Chicken with Sesame Mayonnaise

Total Time:
30 min
Prep:
5 min
Cook:
25 min

Yield:
8 appetizer portions

Ingredients
  • 2 cups chicken stock
  • 2/3 cup fruity white wine
  • 4 teaspoons sesame oil
  • 24 ounces boned and skinned chicken breast
  • 3 egg yolks*
  • 1 teaspoon mustard
  • 2 teaspoons lemon juice
  • 1/2 cup sunflower oil
  • 2 tablespoons sesame seeds
Directions
  • Combine stock and wine in a saucepan. Bring to a boil, then reduce to simmer. Add 2 teaspoons of sesame oil and blend well. Taste for seasoning; the stock should be quite salty.

  • Add the chicken breasts, and simmer slowly for 5 minutes. Remove from heat and let the breasts continue to cook in the warm stock. Check frequently; the breasts are ready when they are just past pink on the inside.

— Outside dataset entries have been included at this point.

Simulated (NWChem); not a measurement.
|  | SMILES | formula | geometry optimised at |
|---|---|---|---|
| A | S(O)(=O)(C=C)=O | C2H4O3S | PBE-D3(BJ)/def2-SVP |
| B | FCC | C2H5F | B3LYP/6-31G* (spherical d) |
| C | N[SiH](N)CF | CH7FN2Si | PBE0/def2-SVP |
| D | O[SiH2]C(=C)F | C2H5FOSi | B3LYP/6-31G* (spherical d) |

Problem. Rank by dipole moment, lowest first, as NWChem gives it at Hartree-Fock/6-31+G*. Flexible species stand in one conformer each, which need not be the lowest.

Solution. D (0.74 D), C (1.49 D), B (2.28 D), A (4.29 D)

  • Remove from stock and cut into broad, thin slices. Let cool.

  • To prepare the mayonnaise, place egg yolks, mustard and lemon juice in the bowl of a food processor. Blend quickly. With the motor running, begin adding the sunflower oil drop by drop. After 1/3 of the oil is added, continue adding in a thin stream and add the remaining 2 teaspoons of sesame oil. Taste for seasoning.

  • In a bowl, combine the chicken and the mayonnaise. Reserve in the refrigerator until ready to serve.

  • Place 2 tablespoons sesame seeds in a small roasting pan. Place under a hot broiler for 2 to 3 minutes, or until golden brown.

  • Garnish chicken with sesame seeds.

  • Suggested drink: Hidalalgo Manzanilla, La Gitana

  • *RAW EGG WARNING

  • Food Network Kitchens suggest caution in consuming raw and lightly-cooked eggs due to the slight risk of Salmonella or other food-borne illness. To reduce this risk, we recommend you use only fresh, properly-refrigerated, clean, grade A or AA eggs with intact shells, and avoid contact between the yolks or whites and the shell.